The Fergusonia File

Sunday, October 29, 2006

Susanna Centlivre's The Busybody, 1709

I can see why Centlivre's The Busybody was such a huge success: it's a fast-paced comedy with a good measure of wit. We've read a number of social comedies this term, but few, if any, made me laugh out loud like this one. In particular, the way that Marplot complicated things was well-handled. It's not that his dialogue was especially humorous, but his bumbling somehow managed to make me laugh (this might have something to do with my being somewhat ill and therefore tired). There's a certain type of situational humour that has you laughing before the key action even takes place; predictability in these cases has a counter-intuitive effect. In this play, I would project ahead to just how Marplot would satisfy his name.

On a more serious note, I was surprised at the number of casual threats of violence, some very explicit (ie. "I had more mind to cut his throat than hear his excuses" III.v.15), in the play. It struck me that casual threats of violence occurred at almost regular intervals throughout; almost none of the longer scenes pass by without someone being threatened or actually beaten (Marplot often falls under each category).

When a writer displays such a "literary tick" I often wonder what underlies it. Finberg foregrounds Marplot's effeminate cowardice, and so we may read the brash violence of the other male characters as establishing a clear divide between the "men and the boys." Women, however, are also threatened with violence (Isabinda does get manhandled in act 5), and twenty-first century readers would normally associate violence toward women as unmanly, or at least ungentlemanly.
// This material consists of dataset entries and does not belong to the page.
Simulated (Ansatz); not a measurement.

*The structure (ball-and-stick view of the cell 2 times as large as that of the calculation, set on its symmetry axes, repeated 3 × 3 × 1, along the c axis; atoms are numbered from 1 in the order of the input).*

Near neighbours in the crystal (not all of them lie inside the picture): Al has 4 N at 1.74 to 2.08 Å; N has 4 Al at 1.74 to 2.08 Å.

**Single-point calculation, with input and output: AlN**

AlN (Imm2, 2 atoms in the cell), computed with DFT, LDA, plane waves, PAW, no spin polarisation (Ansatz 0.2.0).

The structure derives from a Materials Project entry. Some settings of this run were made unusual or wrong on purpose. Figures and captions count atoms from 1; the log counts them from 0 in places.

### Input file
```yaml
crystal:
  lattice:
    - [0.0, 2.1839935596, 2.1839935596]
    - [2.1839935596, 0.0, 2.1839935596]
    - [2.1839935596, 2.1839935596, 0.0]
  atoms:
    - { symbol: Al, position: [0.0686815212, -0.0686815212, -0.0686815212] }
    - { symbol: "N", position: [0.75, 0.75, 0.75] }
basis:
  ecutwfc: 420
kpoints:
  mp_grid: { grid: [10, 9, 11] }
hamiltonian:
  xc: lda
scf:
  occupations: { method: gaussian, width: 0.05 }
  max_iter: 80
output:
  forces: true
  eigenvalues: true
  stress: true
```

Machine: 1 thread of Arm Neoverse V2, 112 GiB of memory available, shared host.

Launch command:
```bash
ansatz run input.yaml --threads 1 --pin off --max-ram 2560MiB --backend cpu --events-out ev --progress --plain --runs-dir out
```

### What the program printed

If Centlivre were only pandering to her audience's desire for violence, then we might expect there to be more actual duals and fights, but threats outnumber actual skirmishes. I think that it's at least safe to say that the comedy (as many do) privileges the making of one's own fate, the taking of matters into one's own hands. In this light, men who are willing to risk everything in a duel emerge as more useful and therefore more desirable. Yet, the macho big-talk is positioned as even more useful than actual violence.

Sunday, October 22, 2006

Editing Trotter's Biographical Entry

The extant Wikipedia article for Catharine Trotter Cockburn, aside from the fact that it is what is called a “stub,” appears to be accurate and objective. If anything, the tone seems too objective, especially in the area of Trotter’s legacy. My task as editor, therefore, is fairly straightforward. I will expand the biography (the details of which seem consistent across the various accounts), and I will add a list of books that Trotter published in her lifetime (or shortly thereafter, her collected works). I will also add a list of books currently in print, available for purchase (a list I compiled by surfing various e-stores like Chapters.ca and Amazon.ca). A good deal of the work I have done consists of synthesizing into the article material that was contained in the external links.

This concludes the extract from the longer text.